Saturday, February 2, 2008

Are you lonesome tonight?

Sex, relationships, friendships, family, parties,...

For the longest time, I (not unlike three-quarter of the world’s population) thought they were means to ease loneliness – fears and ache of being by oneself.Let me tell you what I’ve discovered since I got married three years ago: even though I enjoy intimate moments in my marriage, I would still sometimes experience real painful loneliness.

After much chasing around the bush of heartache, disappointment, rejection and abandonment, for much of my young adult life, I finally discovered (thanks to a friend that I would consider rather wise) that everybody is lonely in some way. That was quite an enlightenment and relief at the same time.

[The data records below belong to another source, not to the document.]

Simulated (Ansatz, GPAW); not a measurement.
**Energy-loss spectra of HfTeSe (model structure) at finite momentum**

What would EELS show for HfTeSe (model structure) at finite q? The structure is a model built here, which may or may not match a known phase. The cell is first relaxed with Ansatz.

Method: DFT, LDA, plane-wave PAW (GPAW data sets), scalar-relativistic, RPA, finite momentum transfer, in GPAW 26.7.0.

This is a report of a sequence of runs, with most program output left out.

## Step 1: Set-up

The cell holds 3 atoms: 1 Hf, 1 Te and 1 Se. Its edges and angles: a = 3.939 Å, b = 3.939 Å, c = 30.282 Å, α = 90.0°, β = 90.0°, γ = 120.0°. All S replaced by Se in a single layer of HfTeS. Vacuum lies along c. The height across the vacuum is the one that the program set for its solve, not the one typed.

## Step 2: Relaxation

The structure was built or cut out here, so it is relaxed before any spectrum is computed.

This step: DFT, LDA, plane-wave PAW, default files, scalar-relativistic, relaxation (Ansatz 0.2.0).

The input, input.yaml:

I remember when I was single, occasionally I would meet people who'd sympathise with me -- they reckoned that since I’m single, I must be lonely. Well, yes, and no.

You see, the deal is this -- the single is commonly perceived as the lonely lot but so are the rest of the people alive. The single is lonely in one way, the married in another; the schoolteacher, the mother, the bankteller and others. It’s true. If you don’t believe me, the next time you go to the bank, ask the teller; or the toll booth attendant.

But is there a reason why we should feel so lonely? Are we really alone? They say, “No man is an island.” But, if we are not islands, why do we feel so alone? If we are "part of the main," why do we so often feel like we are estranged?

Why is it that in spite of - or sometimes, more tragically, because of - our most gut-wrenching efforts to belong and to participate in the sharing of camaraderie or friendship or love, we experience a deep and disturbing distance? The sense of aloneness somehow seems to permeate our existence. Sometimes it subtly, almost unnoticeably lies in the shadows of our consciousness but sometimes it dominates. It is when it dominates that we finally have to unwillingly surrender to it and painfully admit defeat -- confess that we are lonely – as if to actually feel lonely is a highly embarrassing and unnatural thing.

Why?

Or more important (and more unnerving), why would any answer to this question give us little or no consolation? Why does "knowing why" offer so little relief? And our need for intimacy - so hard to find and to share and yet so necessary for a satisfying life?

I'm not sure if I can answer this but what I do know is that no man is an island, we are not alone. My failures, my achievements, my strengths and weaknesses reach beyond the space of “me” - they affect people in my periphery. Whether or not I feel it, my life - every life - touches other lives. We are joined in a responsibility to together make this world a good one for all of us. Each of us warms the world or chills it inasmuch as we offer or withhold respect, kindness, support, love, or truth. In that sense we are all parts of each other's well-being and/or sickness, and we affect the space that we all share.

I guess that is why when we try to look for relief from loneliness in friendship, we end up frustrating the relationship and stifling the other person. The result – we are abandoned (again!), hurt and the tenderness of our hearts hardened further.

But we are also alone. It said that "each heart knows its own bitterness, and none else can share its joy." We each have some identity that is separate (and that separates us) from the community. We are individuals, unique in ourselves. We are responsible for our choices, capable of amazing creativity, good but also evil and destruction.

So, in conclusion, maybe loneliness is a part of our experience and perhaps friendship, camaraderie, intimacy, all those things, and loneliness live together in the same experience. The experience of the living.

So, what do we do while we live?

Maybe we should learn and try to love one another, enjoy each other's company, share in the common work, and endure each other's failures. This will not cure our aloneness, so let's not ask that of each other. We must also learn to not be afraid of a very necessary aloneness as in our solitude we may encounter the unexpected joy.